Don’t Just Pay More Taxes When You Can Implement Enterprise Risk Management (And Own Your Own Insurance Company)
Over time, taxes can take a heavy toll on a business and its owners. Year after year, profits are stripped away to pay taxes often resulting in a business that is less prepared for the challenges and risks it may face in the future. The good news is that, thanks to Congress you don’t have to choose between paying taxes and having an effective and comprehensive approach to risk management.
In the mid-1980s, Congress passed legislation creating the 831 (b) “small” insurance company tax election, making comprehensive risk management, or enterprise risk management (ERM), affordable for small and mid-size companies. A small insurance company is defined as an insurance company that, among other things, collects less than $1.2 million per year in premiums. In most captive insurance company arrangements, premiums are paid by the parent company to the captive insurance company. In return, the captive provides insurance policies to the parent company. As part of a more mature approach to risk management, ERM “blends” third party, commercial insurance coverage with coverage from the CIC to address core, operational and strategic risks. This holistic approach to insurance is more robust and designed to enhance long term survivability.
The 831(b) tax election allows small captive insurance companies to be taxed at a zero percent (0%) tax rate on underwriting profit. Underwriting profit is simply defined as premiums collected less claims paid. Hence, a small business with sufficient risk could pay up to $1.2 million in premiums to its captive insurance company and the captive would pay no taxes. The captive can be owned by the business, the business owner, business owners, heirs or other related parties. Depending on claims, a captive can save up to $600,000 per year in combined federal, state and local income taxes.
Rather than simply emptying the coffers to pay taxes, it is possible for small and mid-size business owners to implement ERM and own their own Captive Insurance Company (CIC). ERM is a more mature, long term approach to risk management and business survival. A CIC forms the chassis of a small business ERM strategy, enabling the business owner to set aside future loss reserves, and obtain valuable insurance protection, with money that would have otherwise been paid as taxes.
It’s worth noting that “small” captive insurance company legislation was a bi-partisan effort passed by a Democratic controlled Congress and signed into law by Republican President, Ronald Reagan. This issue united both sides of the political aisle in America because small captive insurance companies are good for small businesses, make small business ERM possible, and help ensure long term business sustainability. As such, they are good for America.
The illustration below shows why captive ownership is so often good for businesses and good for business owners. It compares the status quo on the left with ERM implementation and captive ownership on the right. This illustration covers a 10 year period and assumes a 4% rate of investment return for both scenarios. Both businesses have third party insurance coverage in place to insure core risks. But, the business on the right which implemented ERM with a captive insurance company, has more insurance coverage and more money. In fact, over a ten year period, the business on the right has almost 80% more wealth than the business on the left. Which of these businesses is better prepared to survive the uncertainties of the business world?
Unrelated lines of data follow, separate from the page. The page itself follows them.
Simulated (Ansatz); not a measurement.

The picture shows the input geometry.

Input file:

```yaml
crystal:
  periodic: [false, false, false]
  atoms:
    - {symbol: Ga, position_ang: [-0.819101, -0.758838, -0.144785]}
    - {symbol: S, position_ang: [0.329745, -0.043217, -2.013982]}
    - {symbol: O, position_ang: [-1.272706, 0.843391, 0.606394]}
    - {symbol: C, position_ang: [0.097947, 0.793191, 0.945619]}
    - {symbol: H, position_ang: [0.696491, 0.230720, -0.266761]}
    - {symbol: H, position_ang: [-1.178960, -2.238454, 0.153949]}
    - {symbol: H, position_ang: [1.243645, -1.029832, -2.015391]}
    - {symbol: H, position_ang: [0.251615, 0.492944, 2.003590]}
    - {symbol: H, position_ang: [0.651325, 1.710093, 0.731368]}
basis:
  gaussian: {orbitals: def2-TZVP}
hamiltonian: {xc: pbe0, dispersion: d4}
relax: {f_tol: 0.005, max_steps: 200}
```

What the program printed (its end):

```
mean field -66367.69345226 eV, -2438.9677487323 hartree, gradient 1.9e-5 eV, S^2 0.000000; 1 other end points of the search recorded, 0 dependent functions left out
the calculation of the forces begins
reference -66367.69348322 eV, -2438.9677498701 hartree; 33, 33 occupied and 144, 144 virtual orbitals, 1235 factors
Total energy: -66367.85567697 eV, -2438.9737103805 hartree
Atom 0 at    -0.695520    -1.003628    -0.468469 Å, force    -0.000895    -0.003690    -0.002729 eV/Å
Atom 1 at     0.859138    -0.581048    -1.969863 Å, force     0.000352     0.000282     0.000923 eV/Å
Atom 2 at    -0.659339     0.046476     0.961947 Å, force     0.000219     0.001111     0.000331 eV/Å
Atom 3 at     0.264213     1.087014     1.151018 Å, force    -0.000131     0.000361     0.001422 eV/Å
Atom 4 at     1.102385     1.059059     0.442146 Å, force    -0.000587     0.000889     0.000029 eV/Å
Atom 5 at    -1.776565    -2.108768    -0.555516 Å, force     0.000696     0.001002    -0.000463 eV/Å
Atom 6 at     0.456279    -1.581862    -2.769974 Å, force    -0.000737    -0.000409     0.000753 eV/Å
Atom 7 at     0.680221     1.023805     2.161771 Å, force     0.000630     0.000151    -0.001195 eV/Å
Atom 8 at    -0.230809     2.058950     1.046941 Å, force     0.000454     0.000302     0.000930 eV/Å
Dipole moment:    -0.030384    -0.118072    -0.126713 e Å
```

Clearly, the business that implemented ERM with a Captive Insurance Company is better prepared for the future. Remember, small insurance company legislation united both sides of the political aisle in America because small captive insurance companies are good for small businesses, good for long term business sustainability, good for employment, and good for America. Don’t just pay more taxes if your business would benefit from owning its own insurance company!